For example, suppose you read in Psalm 46:1 that God is a very present help in times of trouble, and when trouble shows up, you rely on Him for aid. When He answers—and He will, although not always in the expected way—you learn something: God responds to your trust and dependence with a perfect solution to your problem. 

I frequently admonish believers to read the Bible, but I don’t mean skim its pages for facts. Scripture is a living document, and when you do what it says, you discover God is not some ancient, dictating deity but a vibrant friend who wants to connect with you.

Heaven’s Commonwealth

“For our conversation is in heaven; from whence also we look for the Saviour, the Lord Jesus Christ.” (Philippians 3:20)

The translators of the King James Bible used the English word “conversation” in 18 passages, among which are five different Greek terms. Most of the words would be understood by our modern idea “manner of life” or behavior. However, in today’s verse, the word is politeuoma, derived from another Greek word, polites. Our English word “politics” comes from that, especially in the sense of citizenship as it relates to governmental oversight.

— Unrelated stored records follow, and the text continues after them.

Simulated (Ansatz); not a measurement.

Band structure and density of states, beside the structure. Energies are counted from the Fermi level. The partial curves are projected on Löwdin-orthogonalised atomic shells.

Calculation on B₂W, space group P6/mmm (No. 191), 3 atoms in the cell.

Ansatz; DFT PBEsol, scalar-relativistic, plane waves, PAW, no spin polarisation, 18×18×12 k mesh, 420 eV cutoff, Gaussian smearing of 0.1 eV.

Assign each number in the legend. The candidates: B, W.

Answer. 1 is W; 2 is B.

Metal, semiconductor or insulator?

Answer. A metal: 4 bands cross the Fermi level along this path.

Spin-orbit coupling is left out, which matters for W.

The apostle Paul is the only New Testament writer to use the “politics” word, and he does so only two other times. On one occasion, “all Jerusalem was in an uproar” (Acts 21:31) over Paul’s supposed violation of the temple. After giving testimony of his conversion and subsequent ministry to the unruly crowd, Paul said, “Men and brethren, I have lived [politeuomai] in all good conscience before God until this day” (Acts 23:1), simply and boldy declaring that he now lived as a citizen of heaven.

Earlier in his epistle to the Philippian church, Paul had challenged them, “Let your conversation [politeuoma] be as it becometh the gospel of Christ: that whether I come and see you, or else be absent, I may hear of your affairs, that ye stand fast in one spirit, with one mind striving together for the faith of the gospel” (Philippians 1:27). Paul’s challenge is just as clear to us: Live and think like our citizenship is in heaven.

Heaven’s rule may be best understood by our English word “commonwealth,” a political community founded for the common good. We are “joint-heirs” with Christ (Romans 8:17), and we should look “for a city which hath foundations, whose builder and maker is God” (Hebrews 11:10). HMM III

War

In my distress I called to the Lord, and He answered me: “Lord, deliver me from lying lips and a deceitful tongue.” What will He give you, and what will He do to you, you deceitful tongue? A warrior’s sharp arrows, with burning charcoal! (Psalm vv. 1-4).

Why does our Christian pilgrimage seem to be uphill so much of the time? It was the same for the early believers, who faced a tough climb, literally as well as symbolically.

This “pilgrim song” was sung by ancient Israelis as they journeyed up to Jerusalem for their annual feast days. Psalms 12-134 are also identified as “songs of ascent.”

The psalmist has been “burned” by lying lips and deceitful tongues. This personal verbal attack made by warlike adversaries is probably only the beginning of more direct assaults. Still, the sting of a slanderous tongue is enough to launch full-scale war.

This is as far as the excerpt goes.